My heart aches mercilously. I need to see him, to hold him and be held. Such a simple this love is yet in all its origins, there is so much we do not understand of the meaning behind the four-lettered word. Such a word can bring joy, happiness, pleasure. Yet it has a darker side- pain, cufference, depression. How is it a simple word can be said so easily but cause so much feeling? So much we think we know yet so little knowledge we truly posess.
Happiness and depression. These are what pain my heart so. I am happy for his love, his worry, but I fear for what lies a head. I do not know if the darkness that attempts to stand between us will have its way. Will he be kept from me? Will I see him again soon? Hold him as I use to? These questions rack my mind, fill me with emotions I have never experienced before.
I have believed that I loved before him. Those were false pretences brought about by the need to protect one's self from harm. They abused me, torchered my mind and soul. One dared lay his hands upon me and strike me as if I were nothing more than an animal. They meant nothing to me now that I dwell back on memories that I thought were once precious. Little more than droplets of poison that now flood out of my unseen wounds. HE has given me the cure for this poison. Only he has stood by me, made me feel such emotions I dremt impossible. I love him, I know I do. And he feels the same for me.
So simple, as I said, to believe in love. But to find the meaning is impossible. All that feel it's embrace describe love, this emotion, differently. I know my love is hard to describe. It makes me feel like I can touch the sky when ever I am in his arms. His kisses feel as if they were given from the stars themselves. His loving embrace and eyes make me melt and I can feel the fire of his passion melding with mine deep with in my soul. Never before have I felt this way. I embrace it, yet he knows I fear it. Though a year and nine months have passed for us, I still fear it as I still attempt to grasp it. So simple a word, so impossible a meaning...
Now, here I sit. I write all these things yet tell nothing of it is whom I describe. A god perhaps? An existance not of this worldly plane? A creature who has captured my imagionation? None of these are correct. He is as mortal as you or I, he feels just as we do. However, the darkness does not like him feeling things that it deems a hazard. To the darkness, I am a hazard. It hates me, makes itself hate me. Such loathing cannot truly last. We let go of those emotions, unless we make ourselves despise someone. It makes itself hate me, loath me, resent me.

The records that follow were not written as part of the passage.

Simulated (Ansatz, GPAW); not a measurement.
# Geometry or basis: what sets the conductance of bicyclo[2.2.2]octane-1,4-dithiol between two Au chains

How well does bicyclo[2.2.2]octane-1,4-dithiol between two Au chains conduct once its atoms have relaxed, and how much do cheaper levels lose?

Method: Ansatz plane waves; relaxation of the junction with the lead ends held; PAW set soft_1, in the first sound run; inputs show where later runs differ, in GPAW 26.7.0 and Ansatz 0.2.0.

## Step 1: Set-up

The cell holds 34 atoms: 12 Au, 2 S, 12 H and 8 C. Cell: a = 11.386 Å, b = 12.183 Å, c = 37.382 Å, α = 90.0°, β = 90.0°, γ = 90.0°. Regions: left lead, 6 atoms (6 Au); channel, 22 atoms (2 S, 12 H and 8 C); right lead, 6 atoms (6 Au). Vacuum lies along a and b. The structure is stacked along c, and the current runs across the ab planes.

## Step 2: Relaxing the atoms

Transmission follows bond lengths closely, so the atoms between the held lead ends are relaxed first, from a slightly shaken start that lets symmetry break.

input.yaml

Just the way it speaks to me, I am nothing. I am lower than an animal, something that doesn't deserve to exist. Its presence and just the memory of its glare shivers my bones still. It does not want him to be with me for it harnesses unneeded hatred which is what has caused it to become known as the darkness. In reality, I know what it use to be, but it is so hard to remember it as anything more than this thing, this ball of pure hatred and resentment.
The one though, whom I speak of, the one I love, we are engaged. We have been for a year today. We love each other, we could not dream of another being where we are at; yet I still feel the pain. It lessens as I write. Should I see him, hear from him, hold him again, it would dissipate in to nothingness as it has no need to exist in my heart anymore. But the darkness will always be there. Looming, watching, hating. That is all it does. It brings about lies to appeas its hatred of me and spreads them to make others believe that they are indeed true enough. These lies I know are not real, just a way to fuel the resentment. It is truly unhealthy, but the darkness does not realize that by doing so, it makes him want to push away.
It blames me for him pushing away, acting as he does towards it, as if I am truly to blame. I do nothing but want his happiness. I have said nothing that could spawn such things to happen, yet I am still blamed for these occurances. It wants to make him believe that I am the problem. It makes itself believe that I am and wants to eraticate me. He knows that it truly is the problem and has told it this already, before me. That angered it, made it resent me ever more.
I do not understand what it is I have done wrong. Is loving a man such a horrible thing for a woman to do? To want to embrace the man she loves and hold him as if he is the only thing that matters? Apparently so.
Incase you wonder, the darkness that I speak of is not a woman that he is with. He was with no other when we finally got our chance for happiness together. The darkness was a woman once, but does not like that I allow others to see her for what she truly is. That is why she resents me. I have allowed him to see her for what she is and he doesn't enjoy staying there anymore. Yes, they live together but are not a couple. Have you figured it out yet? The darkness that I speak of, the thing that plagues us- that haunts us and we can no longer feel a human soul from-... I can't seem to place it. All I know is that the darkness once felt as we do, once knew what we know, but does not show it.
I can't stop the fear. It has webbed its way into my heart and refuses to leave. All we want is to be happy. We still want to be happy. We are still together, so that is all that matters.